Fix typo in t-074 #688

vr8hub · 2024-05-10T19:54:08Z

I was running a lint on the corpus to investigate something with the test I'm working on, and noticed that t-074 wasn't ignoring italics with a language tag like it was supposed to. I looked up what the @ did in xpath, and then added it and tested some of the ones that were failing before, and they don't now, so I'm hopeful this is the correct fix.

Do you want help fixing the t-074's in the corpus?

acabal · 2024-05-10T20:07:15Z

I think I just fixed this moments ago, I'm cleaning up the corpus right now and testing the new scansion test.

vr8hub · 2024-05-10T20:25:35Z

I've updated the test to include the exclusions, which is what I'm doing with all of the other tests, to catch things like this. I notice the word in the "too long" exclusion is actually not a sound either (Well-a-day); if it wasn't too long, that would actually be a false positive.

Do we want to look for two consecutive single characters between dashes? That seems more indicative of a sound. If so, I'll make the change in the PR with the test update.

acabal · 2024-05-10T20:28:59Z

Sure, test it out to see how it might go. If it's a better test than you can update it.

vr8hub · 2024-05-10T21:17:24Z

Well, it's obviously going to exclude single-letter ones, but it still catches plenty. And, just to see, I made another change for the test, to remove the requirements that it be in italics/emphasis. The rule for using non-break hyphens instead of dashes doesn't say anything about sounds, just stretched out words. In the following examples, some of them might should be tagged sounds and aren't, and some are just extended words.

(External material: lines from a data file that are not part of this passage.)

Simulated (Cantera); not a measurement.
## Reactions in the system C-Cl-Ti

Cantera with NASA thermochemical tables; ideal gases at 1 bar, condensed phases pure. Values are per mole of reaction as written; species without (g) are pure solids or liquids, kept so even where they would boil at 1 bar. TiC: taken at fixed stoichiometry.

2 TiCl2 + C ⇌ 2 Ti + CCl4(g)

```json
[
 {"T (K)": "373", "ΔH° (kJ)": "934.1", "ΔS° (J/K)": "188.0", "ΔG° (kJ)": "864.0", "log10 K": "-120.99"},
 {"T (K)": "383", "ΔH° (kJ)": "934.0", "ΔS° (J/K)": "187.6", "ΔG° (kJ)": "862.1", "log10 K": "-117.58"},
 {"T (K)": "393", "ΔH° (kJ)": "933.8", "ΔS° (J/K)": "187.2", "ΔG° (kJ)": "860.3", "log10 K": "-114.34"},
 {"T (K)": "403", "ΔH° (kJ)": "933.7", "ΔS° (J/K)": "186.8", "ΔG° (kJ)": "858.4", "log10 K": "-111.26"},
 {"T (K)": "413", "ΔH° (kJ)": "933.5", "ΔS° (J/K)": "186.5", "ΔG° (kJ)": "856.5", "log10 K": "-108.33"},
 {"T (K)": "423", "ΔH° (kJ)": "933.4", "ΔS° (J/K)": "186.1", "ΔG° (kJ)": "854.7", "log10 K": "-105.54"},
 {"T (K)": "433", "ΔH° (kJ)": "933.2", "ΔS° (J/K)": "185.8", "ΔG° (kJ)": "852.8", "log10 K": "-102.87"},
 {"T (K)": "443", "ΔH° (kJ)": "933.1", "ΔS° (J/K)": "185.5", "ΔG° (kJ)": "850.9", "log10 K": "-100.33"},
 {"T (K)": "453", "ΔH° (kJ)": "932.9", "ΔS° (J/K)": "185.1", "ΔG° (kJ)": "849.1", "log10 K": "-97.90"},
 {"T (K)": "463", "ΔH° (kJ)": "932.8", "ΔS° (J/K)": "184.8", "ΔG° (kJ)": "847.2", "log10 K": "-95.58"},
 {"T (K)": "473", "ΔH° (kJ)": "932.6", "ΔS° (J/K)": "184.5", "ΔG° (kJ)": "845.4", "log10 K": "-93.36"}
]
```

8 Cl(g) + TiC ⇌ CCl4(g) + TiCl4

The Financier, H-a-a-a-w! and Again that "H-a-a-a-w!
Weinbaum's Short Fiction, “O-o-o-o-o-oh!” I groaned. and “O-o-o-h!” I gasped.
Tom Sawyer, “Y-o-u-u TOM!” and “Steady, steady-y-y-y!”
_The Able McLaughlins, “Pr-r-r-r-r!” he articulated proudly. “Pr-r-r!”
Andreyev's Short Fiction, “R-r-r-r-apscallion!” (he's "roaring," not stuttering)
Such is Life, “H a-a-a-a-a-a-a y!”

And so forth. Plenty of other instances of actual words, not sounds, being extended, which as I understand it from the rule, should be NBH.
It will false-positive on stuttering that extends to two consecutive single letters (most stuttering doesn't, e.g. "Y-you w-want m-me…"), which I assume we don't want using NBH's, but I didn't see much of that; a bit in Wodehouse. What it catches (outside of the italics/emphasis) is certainly a lot more than the false positives.

It also catches spelled-out words where the letters aren't tagged as graphemes/phonemes, of which we also have quite a few. If you decide to keep it to just italics/emphasis, that is probably worth a test of its own.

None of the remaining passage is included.